IT is extraordinary that in a modern city like Hong Kong more than 400,000 people can be left without water supplies to their homes for the best part of a week. It should be unthinkable that they should have to queue, with buckets and bins, and pots and pans, to collect water from tankers. Yet this is the fate of the residents of Tuen Mun following the flooding of the New Territories last week by Severe Tropical Storm Ira.
Once the floodwaters built up, there was no stopping them inundating the Tuen Mun water treatment plant at Fu Tei, damaging both its electric and diesel-powered pumps - and leaving the residents without water for drinking, cooking or washing. The question the Government is asking in the wake of Ira is why has flooding become such a serious problem in the New Territories? It needs to find the answers quickly - and then act to overcome the problems.
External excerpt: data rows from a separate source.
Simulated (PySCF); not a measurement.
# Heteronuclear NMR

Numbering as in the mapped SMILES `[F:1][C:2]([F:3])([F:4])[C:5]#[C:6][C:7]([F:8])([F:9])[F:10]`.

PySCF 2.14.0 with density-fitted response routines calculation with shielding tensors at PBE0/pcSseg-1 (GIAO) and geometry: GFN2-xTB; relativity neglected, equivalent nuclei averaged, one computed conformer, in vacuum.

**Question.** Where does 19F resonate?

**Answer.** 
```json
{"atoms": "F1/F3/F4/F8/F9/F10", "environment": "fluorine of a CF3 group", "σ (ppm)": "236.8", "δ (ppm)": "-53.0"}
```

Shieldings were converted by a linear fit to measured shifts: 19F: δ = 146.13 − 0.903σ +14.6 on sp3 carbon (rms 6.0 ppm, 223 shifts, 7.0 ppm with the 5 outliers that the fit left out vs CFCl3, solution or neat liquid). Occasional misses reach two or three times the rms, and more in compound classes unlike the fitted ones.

Part of the problem may lie simply in the development of the New Territories townships. Concrete and asphalt do not absorb water. They cause it to run off and any town development requires efficient drainage systems to stop the run-off turning into torrents. It seems that in Tuen Mun the drainage system was blocked and the Secretary for Works, James Blake, already has promised that engineers will try to discover why drainage in Tuen Mun was blocked.
The Acting Governor, Sir David Ford, touched on a critical aspect of the problem when he blamed unauthorised changes of land use. He said a special task force would be set up to investigate illegal landfills.
Large tracts of New Territories paddy fields and fish ponds have been turned over to illegal dumps, mainly of old cars or shipping containers. The fields and ponds once absorbed and regulated the flow of water; the dumps add to the run-off problem.
No matter what the Government says about its attempts to control illegal land use in the New Territories, its best efforts so far are not good enough. The illegal dumps should be eradicated simply because they are eyesores but that does not seem to have provided sufficient motivation for the Government. Now that it seems they are contributing the flooding problem, causing damage, dislocation and extreme inconvenience, it may be that the Government will be stirred into taking tougher action.